There have been numerous studies about how people are not working in their dream job. Most people think the best way to change this statistic for you to start your own business. However, this was not an option for. I’m single. I don’t come from a wealthy family. I have no one that I can go to for support. If I quit my job and the business failed, I would be in a serious financial hot mess.
I decided that I would be one of those “crazy” people who pursued their passion while bringing in a steady income. While I was working my 9 to 5, I created a blog called Starengu. This decision left me feeling just as fulfilled. It satisfied my desire for entrepreneurship, keeping up with technology, while not having to stress over how I am going to pay my monthly bills.
For many reasons, it is good to have an outlet. After being on my job for almost six years, I was laid off. This blog helped to pay the bills. I’m really glad I took time to invest in myself and I encourage others to do the same.
Although you will run into some narrow-minded recruiters who are intimidated that a person can handle more than one job, I encourage everyone to invest in themselves to satisfy their desire for fulfillment outside of their 9 to 5 job.
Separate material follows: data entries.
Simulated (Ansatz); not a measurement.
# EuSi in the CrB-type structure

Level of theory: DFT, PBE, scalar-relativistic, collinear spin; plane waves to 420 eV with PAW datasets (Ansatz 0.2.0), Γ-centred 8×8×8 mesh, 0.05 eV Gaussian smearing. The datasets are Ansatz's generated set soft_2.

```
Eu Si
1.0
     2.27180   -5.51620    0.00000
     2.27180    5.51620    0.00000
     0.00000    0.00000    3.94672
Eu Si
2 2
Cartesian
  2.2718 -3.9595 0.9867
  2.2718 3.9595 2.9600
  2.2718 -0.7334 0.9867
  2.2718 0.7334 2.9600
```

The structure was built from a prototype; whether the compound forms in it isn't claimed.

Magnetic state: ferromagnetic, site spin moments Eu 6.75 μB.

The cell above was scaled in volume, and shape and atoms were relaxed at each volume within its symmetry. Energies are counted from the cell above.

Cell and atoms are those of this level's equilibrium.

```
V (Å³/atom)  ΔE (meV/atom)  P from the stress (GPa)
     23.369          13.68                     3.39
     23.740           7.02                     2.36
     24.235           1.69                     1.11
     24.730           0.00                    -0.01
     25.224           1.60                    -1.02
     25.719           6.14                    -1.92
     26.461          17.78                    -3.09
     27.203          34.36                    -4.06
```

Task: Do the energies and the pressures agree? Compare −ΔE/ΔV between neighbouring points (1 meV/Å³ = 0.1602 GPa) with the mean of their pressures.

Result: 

Starengu is where I blog about marketing, productivity, and technology. I treat my blog as a side hustle. It’s my opportunity to connect with other bloggers and small business owners who may or may not have this knowledge. Everything I created for Starengu was built during my spare time (i.e. lunchtime, after work, evenings and weekends). I spend my spare time blogging because it is a fun creative outlet for me. Emphasis on MY spare time.
I was proud of my blog so I included it in my LinkedIn profile. You can imagine how excited I was when I came across job applications that provided an option to list your blog/website. My blog was finally going to get the love I thought it deserved.
My blog was never a “problem” when recruiters were actively recruiting me to join their company while I was working at my last job. However, when I was unemployed the conversation went a little something like this:
Recruiter: “It’s great that you took the initiative to start a blog. That is so awesome. Is your blog something you plan on keeping up when you return back to work?”
Me: “Yes, this is definitely something that I plan on continuing. I started this blog while I was working during my spare time. It doesn’t interfere with my work because it’s something that I do in my spare time.”
Many recruiters have even stated how impressed they were with my experience at Starengu BEFORE I explained that it was a blog! The irony is that these are the same recruiters who most likely would not have given me the time of day if I did not have my blog listed on my LinkedIn profile. An employer should NOT have an issue with their employees having a blog, podcast, etc. (especially, if it is within their field). If anything this should be encouraged for the following reasons:
Let’s be real. There will always be aspects of your job that you don’t enjoy. Creative outlets like blogging, podcasting, etc. enable your employees to feel more energized to complete those mundane tasks.
Many times when employees pursue a side hustle their tends to be a correlation to their current job. Even if it’s not, the mere fact that they are proactive in gaining the skills they lack positions them to be in an even better position to help your company.
The majority of your employers work to live, not live to work. Even if an employee is not working their “dream job” they will still make an effort to do their job to the best of their ability. Many employees that pursue a side hustle fund it with their job. Their actual job may not promote them or provide them with a bonus. Therefore, it’s only fair that an employee should be able to pursue other ways to make up for the lack of income they aren’t receiving from their job.
Employers need to remember that they are hiring people NOT buying them. You cannot control every aspect of your employees’ life. What they choose to do with their paycheck is up to them. Your employees’ blog is not your competition. You should view it as a tool that demonstrates how passionate they are about helping people, continuing their education, demonstrating their expertise, etc.
Employees spend the majority of their day at work. Companies should not place themselves in a position to further monopolize their employees’ time by discouraging or denying their right to start a blog. Encouraging your staff to express their creativity will help prevent them from searching for greener pastures.